Are Google and Facebook Biased Against Trump? Here’s How They Actually Rank News

Earlier this week, President Trump accused Google and Facebook of prioritizing unfavorable coverage about him in their respective news feeds. The accusation comes at a time when both platforms are under increasing pressure to be more transparent about how they decide what content to prioritize.

Last week, several Facebook employees called out a similar discrepancy on the company's internal message board. In a post titled, “We Have a Problem With Political Diversity,” Brian Amerige, a senior Facebook engineer, wrote, “We are a political monoculture that’s intolerant of different views. We claim to welcome all perspectives, but are quick to attack — often in mobs — anyone who presents a view that appears to be in opposition to left-leaning ideology.”

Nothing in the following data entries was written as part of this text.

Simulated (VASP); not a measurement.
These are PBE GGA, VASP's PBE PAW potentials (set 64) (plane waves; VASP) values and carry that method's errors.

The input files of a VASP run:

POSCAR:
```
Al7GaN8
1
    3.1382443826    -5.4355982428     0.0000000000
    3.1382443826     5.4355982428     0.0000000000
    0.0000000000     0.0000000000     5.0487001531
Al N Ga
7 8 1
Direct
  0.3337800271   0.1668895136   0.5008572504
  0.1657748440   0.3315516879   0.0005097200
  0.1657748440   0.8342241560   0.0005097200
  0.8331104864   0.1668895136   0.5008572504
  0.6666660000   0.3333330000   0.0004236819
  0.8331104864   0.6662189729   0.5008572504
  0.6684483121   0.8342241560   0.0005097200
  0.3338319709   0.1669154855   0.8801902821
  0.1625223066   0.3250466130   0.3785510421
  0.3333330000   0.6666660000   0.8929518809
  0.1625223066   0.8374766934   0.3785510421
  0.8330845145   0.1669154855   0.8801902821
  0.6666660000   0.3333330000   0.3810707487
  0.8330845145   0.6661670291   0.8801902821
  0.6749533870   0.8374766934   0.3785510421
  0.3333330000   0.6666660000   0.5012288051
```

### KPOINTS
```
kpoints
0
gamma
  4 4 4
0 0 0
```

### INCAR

Facebook has been seemingly transparent in explaining its ranking process, particularly after its recent algorithm change when the platform produced this explainer video:

This explainer doesn't address how paid content gets prioritized above organic, though, which any social media marketer will tell you is a crucial part of their ad spend. Moreover, this explainer doesn't address the deluge of controversies that have flourished around the legitimacy of news on Facebook, limited to but not including: the aforementioned internal accusation that conservative views are underrepresented, Russian-influenced fake news stories and a clearly communicated policy around patently false purveyors of sensationalist, conspiracy-laden content like Alex Jones (will his banishment from the platform set a precedent)?

Expect to hear more on this next week, when Facebook's chief operating officer Sheryl Sandberg is set to testify in a senate hearing about social media's role in election manipulation. "A team helping Ms. Sandberg get ready for the hearing next Wednesday has warned her that some Republican lawmakers may raise questions about Facebook and biases, according to two people involved in the preparations," writes the New York Times.

Google employees have raised similar concerns about bias to those felt internally at Facebook, although that employee's internal memo was more controversial for its focus on gender expectations.

Google's search rankings, meanwhile, work as a hybrid of AI and human efforts. Google's AI uses web crawlers that collect data based on relevant keywords (hello, SEO!) and generate page results, in part, based on that data. Google's search also chooses which stories have "authority" according to a set of judgments formed about the site publishing them. While Trump may mistake those judgments for bias, they are in fact culled together by a group of 10,000-plus employees identified as "search quality raters." This team's sole responsibility is to assign authority based on the recommendations of professional society, accolades like Pulitzer Prizes and the legitimacy of the reporting.

Ben Spangler, head of SEO on the Performics Practices team at Spark Foundry, says that Facebook going in and making manual updates to its algorithm is necessary, as the platform's tech isn't at the point where the AI intuitively understands how to root out bad actors. As many articles have mentioned this week, the bad actors on Facebook didn't hack a single thing—they simply took advantage of the algorithm's vulnerabilities.

"What they've done over the past few months is manually make updates to discourage the visibility of a lot of these different sites," Spangler says. "I still don't understand how they're going to incorporate that into the AI portion."

Spangler thinks that Facebook's next move will involve incorporating those manual, contextual updates into the next algorithm change. "Google became great at that," he says. "Every time Google's done an algorithm update it's usually revolved around trying to get nonsense like spam sites or link farms, sites that are not there to give great content. Facebook could probably take a page out of Google's book in updating the algorithm to look for contextual clues, which is what we do every day in SEO."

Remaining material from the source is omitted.